Under what conditions is local natural resource governance effective? In my most frequently cited single-authored article to date (197 citations as of August 2018) I argue that efforts to study subnational policy outcomes would benefit from widening the unit of analysis from the most-commonly used local government administration to the local governance system (Andersson, 2004). Many individual local governments, especially in developing countries, lack the human and physical resources to be effective governors by themselves. It is therefore useful to recognize the linkages between different governance actors. The empirical analysis, based on observations in Bolivia’s forestry sector, finds that the degree of connectivity between the actors in a municipal governance system helps explain why some systems are more effective than others are. I have also tested this idea in a broader context in recent work, by comparing the conditions for successful governance of local common goods and services among local governments in Brazil, Chile, Mexico and Peru (Andersson, et al, 2009; Kauneckis and Andersson, 2009; Andersson, 2005, 2006).
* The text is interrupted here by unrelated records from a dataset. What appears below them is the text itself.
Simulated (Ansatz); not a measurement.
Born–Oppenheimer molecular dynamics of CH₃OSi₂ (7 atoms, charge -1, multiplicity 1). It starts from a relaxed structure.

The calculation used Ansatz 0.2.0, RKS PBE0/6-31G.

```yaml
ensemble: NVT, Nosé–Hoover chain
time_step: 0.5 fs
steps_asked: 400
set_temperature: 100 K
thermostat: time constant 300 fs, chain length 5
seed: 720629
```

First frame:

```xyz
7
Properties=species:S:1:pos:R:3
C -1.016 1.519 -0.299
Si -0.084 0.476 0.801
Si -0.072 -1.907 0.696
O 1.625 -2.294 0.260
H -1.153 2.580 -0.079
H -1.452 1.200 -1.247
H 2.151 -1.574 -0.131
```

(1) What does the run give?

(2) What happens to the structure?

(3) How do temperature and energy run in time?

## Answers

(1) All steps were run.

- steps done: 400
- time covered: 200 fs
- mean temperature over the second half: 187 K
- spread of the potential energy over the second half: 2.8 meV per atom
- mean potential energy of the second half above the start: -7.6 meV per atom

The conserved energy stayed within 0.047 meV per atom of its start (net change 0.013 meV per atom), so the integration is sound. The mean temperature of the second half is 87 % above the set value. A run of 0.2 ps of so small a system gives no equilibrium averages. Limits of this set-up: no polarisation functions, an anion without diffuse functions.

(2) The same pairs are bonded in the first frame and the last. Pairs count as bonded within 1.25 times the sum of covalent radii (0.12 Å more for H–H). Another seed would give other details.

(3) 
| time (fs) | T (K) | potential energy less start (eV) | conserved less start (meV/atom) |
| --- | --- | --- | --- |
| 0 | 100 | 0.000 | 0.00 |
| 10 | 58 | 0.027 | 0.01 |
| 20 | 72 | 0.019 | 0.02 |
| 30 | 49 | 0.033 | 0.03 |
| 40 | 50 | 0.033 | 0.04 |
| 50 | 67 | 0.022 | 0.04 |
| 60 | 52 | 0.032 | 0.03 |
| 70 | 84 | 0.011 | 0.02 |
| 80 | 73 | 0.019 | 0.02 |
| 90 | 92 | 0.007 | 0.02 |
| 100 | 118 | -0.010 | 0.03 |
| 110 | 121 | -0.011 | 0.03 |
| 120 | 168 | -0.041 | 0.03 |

One of contributions of this research is that it shows the incredible subnational variation that exists for environmental governance in many Latin American countries. And perhaps the most controversial finding is that contrary to conventional wisdom in this literature, I have shown that the availability of financial resources and formally trained employees have very little to do with environmental performance. The performance of local institutions is a far better predictor of such performance.
My most acknowledged contribution to the field of comparative development policy is probably my work on the incentives of development aid. This work started out as a commissioned study for the Swedish International Development Cooperation Agency (Sida) and eventually resulted in a peer-reviewed book, published by Oxford University Press (2005). The study analyzes the incentives structures that are often present in multi and bilateral aid programs.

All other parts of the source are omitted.